Mark Chapman’s last day on public exhibition for the murder of John Lennon was a reminder of the penalties we incur from our habitual neglect of apparently negligible people. He arrived in court to be sentenced with his hair and his flesh trimmer than we had ever seen them and sat holding The Catcher in the Rye before him like a missal throughout the nearly five hours it took to argue out what was to be done with him.

It was an argument notable for the absence of any real dispute about the swarm-haunted interior he had so long struggled with and once more managed to hide within an outward semblance as blank as a milk bottle. Jonathan Marks, his counsel, called him “a very dangerous man,” and Assistant District Attorney Allen Sullivan described him as someone “interested only in himself” and incapable of sorrow or remorse.

The largest portion of the day was occupied by Dr. Daniel Schwartz, the defense’s chief psychiatric witness, whose testimony had the particular fascination that resides in the discovery that any human container can look so empty and turn out to be packed to the point of bursting.

Chapman was only nine or ten, Schwartz reported, when he began populating the walls of his room with little people, his creation as Man is God’s. Sometimes he treated them to Beatle concerts, with the performers represented by his toy soldiers with pictures of guitars pasted over their guns. Sometimes his tiny subjects angered him and he disposed of troublemakers by pressing an imaginary destruction button on his sofa.

As he grew older, the fight to control himself and his rage grew more hectic still. He tried to order it by appointing a government of checks and balances with himself as a constitutional president subject to advice by a cabinet and restraint by a parliament. One committee supervised his budget, another managed his health, and another—of defense—held him back whenever some slight goaded him toward aggression.

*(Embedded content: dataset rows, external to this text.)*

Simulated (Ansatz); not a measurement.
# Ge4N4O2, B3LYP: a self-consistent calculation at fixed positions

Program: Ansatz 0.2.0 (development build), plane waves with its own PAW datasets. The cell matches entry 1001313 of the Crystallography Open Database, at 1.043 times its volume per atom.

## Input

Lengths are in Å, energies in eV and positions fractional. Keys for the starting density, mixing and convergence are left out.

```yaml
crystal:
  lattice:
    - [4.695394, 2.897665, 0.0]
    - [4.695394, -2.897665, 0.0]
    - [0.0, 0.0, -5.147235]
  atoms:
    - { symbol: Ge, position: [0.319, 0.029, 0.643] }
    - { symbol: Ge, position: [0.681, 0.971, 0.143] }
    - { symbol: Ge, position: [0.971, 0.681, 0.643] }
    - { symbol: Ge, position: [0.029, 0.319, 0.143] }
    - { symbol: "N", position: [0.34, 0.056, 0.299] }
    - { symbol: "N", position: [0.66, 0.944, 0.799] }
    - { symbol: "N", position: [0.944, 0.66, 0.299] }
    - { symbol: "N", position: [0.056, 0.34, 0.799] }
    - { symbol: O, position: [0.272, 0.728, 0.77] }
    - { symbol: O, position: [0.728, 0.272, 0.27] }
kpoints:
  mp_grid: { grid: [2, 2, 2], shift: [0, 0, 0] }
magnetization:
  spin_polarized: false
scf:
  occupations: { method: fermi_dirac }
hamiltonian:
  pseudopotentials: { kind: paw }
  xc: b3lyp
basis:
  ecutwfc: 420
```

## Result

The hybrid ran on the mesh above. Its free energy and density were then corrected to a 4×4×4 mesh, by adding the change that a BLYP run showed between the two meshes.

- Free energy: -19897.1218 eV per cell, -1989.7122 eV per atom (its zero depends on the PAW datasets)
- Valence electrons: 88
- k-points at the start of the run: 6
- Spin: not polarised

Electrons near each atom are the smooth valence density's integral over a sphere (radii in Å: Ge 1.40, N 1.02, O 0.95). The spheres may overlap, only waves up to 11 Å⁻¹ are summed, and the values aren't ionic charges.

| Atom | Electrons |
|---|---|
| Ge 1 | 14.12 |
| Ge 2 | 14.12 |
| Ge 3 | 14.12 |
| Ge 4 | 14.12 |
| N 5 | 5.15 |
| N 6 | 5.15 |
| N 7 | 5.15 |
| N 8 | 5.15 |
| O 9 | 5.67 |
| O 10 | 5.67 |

With time, as presidents often do, he removed himself more and more from the ordinary citizens of his fancied kingdom and confined his contacts with them to appearances of state on television. But his dependence upon the elite grew more and more intense; sometimes his Congress would meet all night before it could decide his course. He was twenty-two before he dissolved his government. Early in the summer of 1980, he reassembled some of its more trusted leaders to propose killing John Lennon.

“They didn’t want any part of it,” Chapman told Daniel Schwartz. His interior structure, in so many ways ingenious and in not a few charming, had collapsed; and Mark Chapman was without a government.

He had thought off and on of killing himself and then, Schwartz believes, his illimitable imagination carried him to the idea that his salvation could be to create a substitute self, kill it, and be reborn.

John Lennon, Schwartz guessed, was Mark Chapman’s chosen substitute suicide. He set out to make his life as much like Lennon’s as he could, marrying a woman of Asiatic origin and deciding, at the age of twenty-four, to retire from the world of work as Lennon had. When he quit his last paltry job, the name he chose to sign out was John Lennon’s.

District Attorney Sullivan insisted that Chapman had fired only to gain fame with an act that “required no more talent than is needed to shoot a man in the back.” There is no real quarrel between this concept and Schwartz’s; both argue that Chapman felt himself nothing and wanted to be everything.

Just before the sentence Chapman was asked if he had anything to say and he answered that he did. His voice was unexpectedly light, gentle, and soft. He had selected a passage from The Catcher in the Rye as “my final spoken word.” It was those lines where Holden Caulfield pictures “all the little children” playing in the field with only himself there to watch and catch them before they fall off the cliff.

“Nobody’s around. Nobody big that is, except me.”

It was the world of little people he had invented as his property when he was a child and had lost when he had tried to carry it with him as a grown-up. Judge Dennis Edwards sentenced him to the full twenty-to-life, and, when he went away, he forgot to take the book with him. But then his true worst punishment may be that he has lost his hold on that phantom world. Since his arrest, he told Schwartz, several loyal cabinet members have begged him to reform his government; but he is afraid to call them back to office because he thinks that, once he’s in prison, they will be ashamed of him and run away.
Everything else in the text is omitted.